A number of considerations:
Yes, a SSH server exposed to the Internet is going to be subject to incessant, large-scale brute-force attacks. At the very least you need some defense like Fail2ban or CSF-LFD. This will quickly ban offending IP addresses at firewall level.
Without this protection, and even if you have a strong password, your server will have to fend off the attacks, creating unnecessary load and waste of bandwidth. Think hundreds, maybe thousands of simultaneous attacks.
You can use a non-standard port for the SSH server, you will still get probes but fewer of them.
Maybe a better solution is to set up port knocking. The trick is to make the port open only to those who know the right combination.
If your home network has a static WAN IP address, then you could restrict the SSH server to predetermined, whitelisted hosts.
Another technique if you have a static/stable IP address is to do reverse SSH: instead of connecting to the server, let the server call 'home'. Use
autossh so that the connection is automatically restored between reboots or network outages.
However it seems to me that a VPN is a better alternative.

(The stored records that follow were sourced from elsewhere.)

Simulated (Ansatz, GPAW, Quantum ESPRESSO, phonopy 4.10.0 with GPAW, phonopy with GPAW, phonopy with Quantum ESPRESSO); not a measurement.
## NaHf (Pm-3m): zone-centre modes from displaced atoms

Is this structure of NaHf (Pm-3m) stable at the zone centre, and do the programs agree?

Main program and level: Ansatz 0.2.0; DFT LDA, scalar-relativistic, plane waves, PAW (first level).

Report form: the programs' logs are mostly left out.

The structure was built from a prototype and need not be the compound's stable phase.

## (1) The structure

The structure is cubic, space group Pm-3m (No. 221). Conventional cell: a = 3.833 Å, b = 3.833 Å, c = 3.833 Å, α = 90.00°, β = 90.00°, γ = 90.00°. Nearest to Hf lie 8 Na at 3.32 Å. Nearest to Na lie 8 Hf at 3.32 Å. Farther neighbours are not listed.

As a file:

OpenVPN can run in UDP, or TCP, or both. I believe UDP is the default, and UDP is more difficult to scan (see nmap manual regarding UDP scanning), and most attacks focus on TCP services.
Which does not mean UDP cannot be a danger: just think of DNS or NTP reflection attacks.
Here you are, now you can combine several techniques, for example OpenVPN with port knocking and you have a setup that is quite stealth. If you don't want the hassle of installing a VPN and prefer to stick to the already-installed SSH the same steps can be used to protect your server.